"Over and over, I’ve had this experience where I wrote something or I made something, and in retrospect it became very clear that a lot of the material, and just the pathways of thinking involved, were building up long before the 'on period' in an 'off period.' So, I don’t want to make it seem like all off time is actually productive." —Jenny Odell on The Creative Independent (On taking the time you need to notice, think, and grow)

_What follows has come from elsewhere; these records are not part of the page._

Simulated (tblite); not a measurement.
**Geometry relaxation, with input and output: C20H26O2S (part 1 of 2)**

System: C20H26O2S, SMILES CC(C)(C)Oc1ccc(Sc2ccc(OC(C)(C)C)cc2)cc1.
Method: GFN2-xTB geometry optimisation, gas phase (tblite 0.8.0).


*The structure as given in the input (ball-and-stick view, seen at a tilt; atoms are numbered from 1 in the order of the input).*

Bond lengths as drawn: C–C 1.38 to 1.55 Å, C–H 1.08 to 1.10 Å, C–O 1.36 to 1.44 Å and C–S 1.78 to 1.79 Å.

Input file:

I'm not sure how I became interested in reading Coming to My Senses: The Making of a Counterculture Cook by Alice Waters. I've never considered myself someone interested in the world of food in any meaningful way but I like learning about people's creative practices. The book is the memoir of restaurateur and chef Alice Waters who started and has run a pioneering local and organic restaurant in Berkeley since the 1970s. She attempts with the story of her early life what Waters seemingly aims for in her food, breaking it down to its most fundamental, most clear, honest and special parts. Waters tidily connects her upbringing by an uncharacteristically accepting family in 1950s, her travels in Europe, the people, particularly lovers and friends who move through her world to the opening of Chez Panisse. I've been feeling inspired lately, even more than usual, by learning about other people's practices and work. I love to hear about communities of creative people coming together around a big vision, as cheesy as that sounds. Something about building something new together, throwing your weight into a shared project. I got different flavors of that a couple weeks ago watching Spaceship Earth, McQueen, and Filmworker back to back on a Saturday. I do wish that Alice Waters was more specific about how she was influenced by the Free Speech Moment and counterculture. I'm always craving models of how people square and embed their politics with creative outputs and try to build the world they want to see. And it's feels like a missed opportunity that the book ends with the opening of the restaurant. But this book doesn't have to be everything to everyone and now I get to follow this lead to learn more about Slow Food. Water's commitment to beauty and her admiration and relationship to creativity and the arts is really lovely to read about. Her passion for light, design, space, flowers, dress, film, and music make my heart sing. It's not a perfect memoir but I liked immersing myself in this book and I feel full of daydreams about whatever my Chez Panisse will be.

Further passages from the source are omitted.